But, as usual with quality fiction, it's the private lives that engage you most. The novel begins with a just-discovered family member, and ends with the deaths of two others, three generations apart.
In between are births and marriages; separations and reconciliations and abortions; multiple farmers and farming practices. Golden Age comes with a crammed double-page family bush which you'll be referring to often. With so many characters, there's a lot of introduction, explanation, recapitulation.
We have unremittingly unpleasant Michael; Lois, who believes God will provide but stockpiles in the cellar; Philip, who corrects others' grammar as he dies; the aunt who will "sigh and carry on, whether raptured up or left behind" - plus scores more.
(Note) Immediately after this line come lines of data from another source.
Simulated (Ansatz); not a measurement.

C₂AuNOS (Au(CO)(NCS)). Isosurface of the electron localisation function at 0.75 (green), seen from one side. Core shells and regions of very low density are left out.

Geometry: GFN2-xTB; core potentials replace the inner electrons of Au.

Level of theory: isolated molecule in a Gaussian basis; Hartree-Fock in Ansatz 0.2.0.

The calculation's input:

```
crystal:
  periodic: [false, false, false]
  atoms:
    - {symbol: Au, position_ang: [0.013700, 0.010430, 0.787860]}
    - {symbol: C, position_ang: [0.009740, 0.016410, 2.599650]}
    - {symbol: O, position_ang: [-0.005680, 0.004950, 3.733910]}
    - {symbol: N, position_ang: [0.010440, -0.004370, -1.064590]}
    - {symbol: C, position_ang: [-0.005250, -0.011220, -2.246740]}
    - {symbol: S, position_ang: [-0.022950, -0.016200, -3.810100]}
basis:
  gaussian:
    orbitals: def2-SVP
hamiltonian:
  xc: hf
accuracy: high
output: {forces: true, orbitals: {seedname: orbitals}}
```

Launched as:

It happens mostly on the ancient seabed of Iowa, with its far horizons, droughts and lightning storms:
"brilliant, silent forks like the nervous systems of giants". Farmers now spend hours on the computer, talk loans and growth mediums, walk the fields holding a moisture meter.
The years trek towards an emphatically dystopian near-future. The Missouri is running dry; much of South Dakota is abandoned to dust and dereliction. Gangs of feral teenagers roam. Elsewhere in the world, the EU has sent in troops to quell an uprising in Greece. Yet the book ends not only with obliteration, but acceptance and renewal.
The research is meticulous. Sometimes it squats heavily on the narrative, but mostly the period details stream by. Smiley's control of her characters is astonishing; nearly all are distinctive, credible, sewn almost seamlessly into her family quilt.
"Do you think we've lived through a golden age?" asks one near the novel's end. The answer is ambivalent, but there's no doubt that Smiley has mined rich ore and lore from her Iowans.
• Golden Age by Jane Smiley (Mantle $34.99).